The gender wage gap in tech is alive and well, albeit improving — slightly.

In 2020, male job candidates were offered higher salaries than their female counterparts for the same role at the same company 59 per cent of the time, according to data collected by Hired, a platform that matches job seekers with open technology and sales roles. On average, those salaries were 3 per cent higher for men than women. Though certain markets have bigger gaps than others. In London, men have 10 per cent higher pay, compared to 5 per cent in the San Francisco Bay Area and 7 per cent in New York.

The gap shrunk slightly from 2019, when male candidates got higher offers 65 per cent of the time, and received an average pay of 4 per cent more than women. It improved for people of color too, as Black candidates saw wages that were 4 per cent lower than the baseline in 2020 compared to a gap of 5 per cent in 2019.

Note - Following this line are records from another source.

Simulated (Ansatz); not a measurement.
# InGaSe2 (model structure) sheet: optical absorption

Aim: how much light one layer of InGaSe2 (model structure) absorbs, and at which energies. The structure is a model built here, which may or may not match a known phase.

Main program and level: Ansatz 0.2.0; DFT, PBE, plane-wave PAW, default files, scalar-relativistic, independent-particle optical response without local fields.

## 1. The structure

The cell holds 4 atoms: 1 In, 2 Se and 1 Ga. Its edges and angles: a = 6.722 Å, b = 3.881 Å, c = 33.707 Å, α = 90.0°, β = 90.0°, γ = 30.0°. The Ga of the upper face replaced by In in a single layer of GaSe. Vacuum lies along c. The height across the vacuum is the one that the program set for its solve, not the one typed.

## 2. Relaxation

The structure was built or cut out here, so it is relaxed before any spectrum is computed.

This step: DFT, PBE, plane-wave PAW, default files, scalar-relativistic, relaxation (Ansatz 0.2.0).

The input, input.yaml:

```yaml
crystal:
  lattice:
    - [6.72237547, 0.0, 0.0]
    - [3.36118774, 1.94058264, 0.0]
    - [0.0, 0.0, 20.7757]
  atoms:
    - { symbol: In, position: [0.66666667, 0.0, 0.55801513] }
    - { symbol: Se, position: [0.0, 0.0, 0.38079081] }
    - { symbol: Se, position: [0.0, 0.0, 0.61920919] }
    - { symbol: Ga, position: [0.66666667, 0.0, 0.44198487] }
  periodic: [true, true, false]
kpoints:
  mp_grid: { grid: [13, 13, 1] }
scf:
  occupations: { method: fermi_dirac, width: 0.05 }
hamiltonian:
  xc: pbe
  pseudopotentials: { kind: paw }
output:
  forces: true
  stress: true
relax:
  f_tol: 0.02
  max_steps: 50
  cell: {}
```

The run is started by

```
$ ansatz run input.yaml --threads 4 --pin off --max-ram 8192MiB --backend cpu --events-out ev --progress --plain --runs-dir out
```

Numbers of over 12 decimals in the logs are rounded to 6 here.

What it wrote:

“We were pleasantly surprised and excited to see that the gap is narrowing in terms of in terms of the wage gap, but we have a long way to go,” said Josh Brenner, chief executive officer at Hired. “We continue to see that underrepresented groups across the board are paid less than their White male counterparts for the same role.”

The tech industry is notorious for its bro culture, defined by high-flying companies that are mostly male and have long had a history of widespread bias. While women are entering the field in greater numbers and starting to move up the ranks, progress is slow, and is especially reflected in pay. It’s also taken on a new prominence since last year’s Black Lives Matter protests, as companies have placed a renewed focus on narrowing racial inequity.

The discrepancies can often be a self-fulfilling prophecy. Women expected to earn 6 per cent less than men in 2019 compared to 3 per cent in 2020, improving alongside the actual wage gap. The two are so strongly correlated that a narrowing gap in expectations can end the resulting disparity entirely, Brenner said.

“People can get stuck in a cycle of having lower pay over time because they truly don’t know,” Brenner said. “They don’t know what is the average or what is the fair compensation for the role, for the experience that they have.”

One of the best ways for businesses to move toward pay equality is by being transparent with compensation data, Brenner said. Companies like Starbucks Corp. and McDonald’s Corp. are increasingly releasing more statistics about the breakdown of their workforces. More may follow suit under President Joe Biden’s Paycheck Fairness Act, which requires employers to provide pay information data regarding the sex, race and national origin of employees to the U.S. Equal Employment Opportunity Commission to help enforce federal laws prohibiting pay discrimination.

Hired surveyed more than 2,000 tech employees over the course of last year. It also drew data from its network of over 10,000 participating companies.